Regional Road Safety

I rise today, Mr President, to speak on the devastating and growing concern over regional road safety. 

Today, the current road fatalities for 2023 sit at 59, fast approaching last year’s total of 71 deaths for the entire year.

I am appalled by these statistics, and as a state, we must do better to protect the safety of those using our road network, or else bear the responsibility for the ongoing loss of lives. 

The all-too-familiar Facebook community news post sharing another tragic fatality has pushed local communities to petition for change. 

Again, regional communities are left heartbroken and distraught as families, friends, and communities mourn the shocking death of a life taken too soon. 

On the 27th of May 2023, a petition titled ‘Grant Safe Country Roads for SA’ was created. Already, 6 262 signatures support this petition, which only grows daily.

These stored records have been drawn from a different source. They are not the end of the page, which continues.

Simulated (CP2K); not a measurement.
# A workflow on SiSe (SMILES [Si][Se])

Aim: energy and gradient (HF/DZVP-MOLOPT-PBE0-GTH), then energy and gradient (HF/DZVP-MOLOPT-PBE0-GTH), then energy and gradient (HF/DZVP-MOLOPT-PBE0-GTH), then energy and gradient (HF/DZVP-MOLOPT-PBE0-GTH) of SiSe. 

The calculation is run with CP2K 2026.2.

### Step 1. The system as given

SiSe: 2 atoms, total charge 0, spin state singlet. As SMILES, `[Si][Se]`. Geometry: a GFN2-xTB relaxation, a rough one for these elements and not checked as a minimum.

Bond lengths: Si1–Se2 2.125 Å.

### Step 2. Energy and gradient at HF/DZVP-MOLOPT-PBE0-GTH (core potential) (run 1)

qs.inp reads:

I want to assure local communities that their outcry has been heard. We cannot afford to lose any more lives – particularly young lives – on South Australian roads. 

Young drivers from rural South Australia are up to three times more likely than those living in metropolitan Adelaide to lose their life or be seriously injured in a road crash. 

Within these statistics is a significant cohort who travel for their education or access services unavailable in the regions.

Between 2017 and 2021, 43% of drivers killed or seriously injured on rural roads were aged 16-24. 

When speaking on this topic, I can’t help but think of my 16-year-old daughter, who has just entered this eight-year increased risk. 

At the thought of my daughter making up these statistics, Mr President, I am terrified, and I am sure many can relate. 

Campaigns such as ‘Selfish Pr*ck’, ‘Speeders come out of nowhere’, and ‘No One’s Driving if You’re Distracted’ are insufficient at reducing the road death toll.

I stand in support of the ‘Enough is Enough’ message. 

Fifty-nine lives lost are 59 too many. The ripple effect of road fatalities has embedded a growing fear of driving and left heartbroken and traumatised communities in its wake. 

Teenagers and young people should not face their friends’ funerals, and parents should never be confronted with their child’s death due to their getting behind the wheel. 

I support the Shadow Minister for Infrastructure and Transport’s call for the government to form a bipartisan road safety summit. 

We need a targeted approach to reduce these statistics and implement proactive and preventative measures where current methods falter.

When we look at the few survivors of serious road crashes, such as Holly Scott– we can learn valuable lessons about road safety.

Holly actively shares the lessons as part of her role as SAPOL’s first Road Safety Ambassador. 

We are fortunate for people like Holly who speak to young drivers in an attempt to change the mindset of our youth, who we know are more susceptible to the fatal five – speeding, drunk and drug driving, distraction, dangerous road use, and not wearing seatbelts.  

We must look seriously at other solutions, like defensive driving courses, which teach high-level vehicle control skills and train drivers in various weather and road conditions. 

The standard hazard perception simulation test does not protect our drivers from real-world hazards. 

We know that defensive driving courses reduce the risk of collision and develop better drivers by testing them in controlled, hazardous environments. 

But while South Australia continues its upward trajectory, other states are declining – we must ask ourselves, what are we doing wrong? 

And what can we do to make it right?

Novel approaches such as that used by the company ‘Save a Life Australia’ should be more widely implemented across the state. 

Save a Life Australia uses a virtual reality driving simulator that exposes the user and those watching on a screen to the dangers of inattentive driving. While this exposure can be confronting, our state has reached a point where exposure and confrontation should be utilised if it means saving a life.

Sadly, when saying goodbye to family and friends, it is a habit in our regional communities to hug them tight and say, ‘Drive safe’.

These embraces have become tighter and the words more fearful with each addition to the road death toll. 

This must change. Drivers deserve to feel safe on our roads, and they deserve to arrive safely at their homes and their loved ones.

Mr President, I wish to extend my deepest condolences to the heartbroken families, friends and communities of the 59 people who have lost their lives on our roads this year – may they rest in peace.